In contrast to its earlier p575 clusters, IBM does now provide a proprietary
interconnect for the system based on in-house optical technology. Each node
contains 224 optical transceivers that each constitute 12 1.25 GB/s send- and
recieve lanes. Ten out of these 12 lanes are used for normal communication where
the two other lanes can act as a fall-back when one of the regular links fails.
The number of links/node is sufficient to directly connect to 127 others and to
achieve the connection to the maximal configuration of 2048 nodes a second level
of interconnection can be realised though hub modules. Depending on the relative
position of the nodes the bandwidth varies: 336 GB/s to 7 other QCMs, 320
GB/s to remote nodes, and 240 GB/s from local to remote nodes. Note that these
are the aggregate bandwidth from all lanes together.
Like the former p575 the p775 system is accessed through a front-end control
workstation that also monitors system failures. Failing nodes can be taken off
line and exchanged without interrupting service. Because of the very dense
packaging of the units that house the POWER7 processors are water cooled.

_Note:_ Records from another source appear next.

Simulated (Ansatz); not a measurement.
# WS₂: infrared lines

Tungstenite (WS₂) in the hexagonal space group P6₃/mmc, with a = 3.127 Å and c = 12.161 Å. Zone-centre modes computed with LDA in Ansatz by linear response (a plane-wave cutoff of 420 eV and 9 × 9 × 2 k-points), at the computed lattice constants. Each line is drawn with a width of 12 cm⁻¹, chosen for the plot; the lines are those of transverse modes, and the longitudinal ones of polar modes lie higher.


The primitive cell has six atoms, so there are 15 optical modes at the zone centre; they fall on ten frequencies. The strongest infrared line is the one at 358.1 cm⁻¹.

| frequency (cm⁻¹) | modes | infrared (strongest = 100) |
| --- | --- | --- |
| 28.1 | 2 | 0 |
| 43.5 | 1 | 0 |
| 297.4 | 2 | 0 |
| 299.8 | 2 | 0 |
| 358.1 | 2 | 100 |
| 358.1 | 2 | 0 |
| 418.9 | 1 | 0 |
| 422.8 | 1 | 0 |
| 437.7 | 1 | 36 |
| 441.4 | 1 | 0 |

Applications can be run using PVM or MPI. IBM used to support High Performance
Fortran, both a proprietary version and a compiler from the Portland Group. It
is not clear whether this is still the case. IBM uses its own PVM version from
which the data format converter XDR has been stripped. This results in a lower
overhead at the cost of generality. Also the MPI implementation, MPI-F, is
optimised for the p775-based systems. As the nodes are in effect shared-memory
SMP systems, within the nodes OpenMP can be employed for shared-memory
parallelism and it can be freely mixed with MPI if needed. In addition to its
own AIX OS IBM also supports one Linux distributions: the professional
version of RedHat Linux is available for the p775 series.
Measured Performances:
In [39] a speed of 1.52 Pflop/s was reported
for a 63,360-core system. The efficiency for solving the dense linear system was
77.9%.
|